You Can Always Go to Gold

For five millennia, gold has stood for money and maintained its purchasing power over time. Gold, above all else, is an accepted standard of value that seldom depreciates. In fact, an ounce of gold has maintained the approximate same value since pax romana.

An ounce of gold has always been able to purchase fine set of clothes. If you look at what an ounce of gold bought 100 years ago, it bought a nice set of clothes. Today $880 -- the current price of an ounce of gold -- still buys a fine set of clothes.

Given the volatile market, gold and its consistency in value is a reassuring investment. Gold is in about the fifth inning of a bullish cycle. The good news is that the gold market hasn't reached its full appreciation. You still have time to catch some upside and insulate your net worth.

Before analyzing the gold market, let's take a quick look at where we are in the cycle. In broad terms, tangible and financial assets oscillate in 20-year cycles of outperformance and underperformance. It's always wise to overweight investments in the asset classes in secular bull markets. Tangible assets have been in a secular bull market for the last decade. Despite this year's horrific declines, the bull market in gold remains intact.

With stocks falling to and past reasonable levels in the shadow of the credit crisis and impending global recession, the best bull market around remains precious metals. Gold and other precious metals are tangible assets, similar to real estate, commodities, precious metals, gems and collectibles. Financial assets are IOUs, either debt (bonds) or ownership interests (equity).

I believe that bonds and equities will continue to deliver below average returns over the next couple of years and therefore, most investors should keep some of their net worth in gold. Based on the patterns of historical cycles, I won't be surprised if gold climbs to $2,000, $4,000, or even $5,000 per ounce in the decade ahead.

Consider adding gold to your portfolio. First, in a turbulent market like this one, you want to diversify away from financial assets. And while diversification can be elusive in market crashes, if you have been in cash and gold this year, you wouldn't have lost any money at all -- gold is up 4% year to date and T-bills have returned approximately 1% year to date.

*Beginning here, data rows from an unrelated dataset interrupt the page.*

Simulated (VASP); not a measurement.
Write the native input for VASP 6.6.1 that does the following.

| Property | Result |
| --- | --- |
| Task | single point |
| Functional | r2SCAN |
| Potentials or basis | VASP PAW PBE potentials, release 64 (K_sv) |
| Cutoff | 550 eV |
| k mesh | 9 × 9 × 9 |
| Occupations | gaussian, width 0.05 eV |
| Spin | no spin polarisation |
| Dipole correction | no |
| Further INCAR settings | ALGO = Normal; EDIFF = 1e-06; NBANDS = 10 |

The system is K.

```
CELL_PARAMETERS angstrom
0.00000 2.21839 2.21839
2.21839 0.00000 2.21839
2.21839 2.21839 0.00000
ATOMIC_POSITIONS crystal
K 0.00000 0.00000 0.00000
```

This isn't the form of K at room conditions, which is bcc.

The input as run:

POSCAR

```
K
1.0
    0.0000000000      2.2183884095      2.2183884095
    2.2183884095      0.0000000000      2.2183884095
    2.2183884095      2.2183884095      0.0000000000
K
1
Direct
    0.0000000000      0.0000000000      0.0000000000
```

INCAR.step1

The theory of diversification is that you always want some of your assets moving in the opposite direction of your other assets. Over the last 100 years, gold has been lowly or negatively correlated to the dollar, stocks, and bonds. As such, it's pretty likely to do well, when stocks and bonds do poorly. And besides treasury bonds -- the last asset class still in a bubble -- bonds have clearly entered their own bear market.

Now, let's examine the gold market. You can see in the following graph how gold has outperformed once stocks stopped performing in 2000.

Gold vs. the Dow Jones (1980-2008)
Click here for larger image.

The gold bear market began in 1980 after the Hunt brothers failed in their attempt to corner the silver market. Gold reached $850 an ounce briefly while silver touched $50 an ounce. In 1983, gold fell solidly below $500 and investors began to abandon it as an asset class.

The bear didn't release its grip on precious metals until late 2001. Bear markets end when the asset in question is thoroughly despised. Like the "death of equities" proclamation by Business Week on its August 1979 cover, gold suffered a similar eulogy in 1999-2001, while the great bull market in stocks took its last gasps of air.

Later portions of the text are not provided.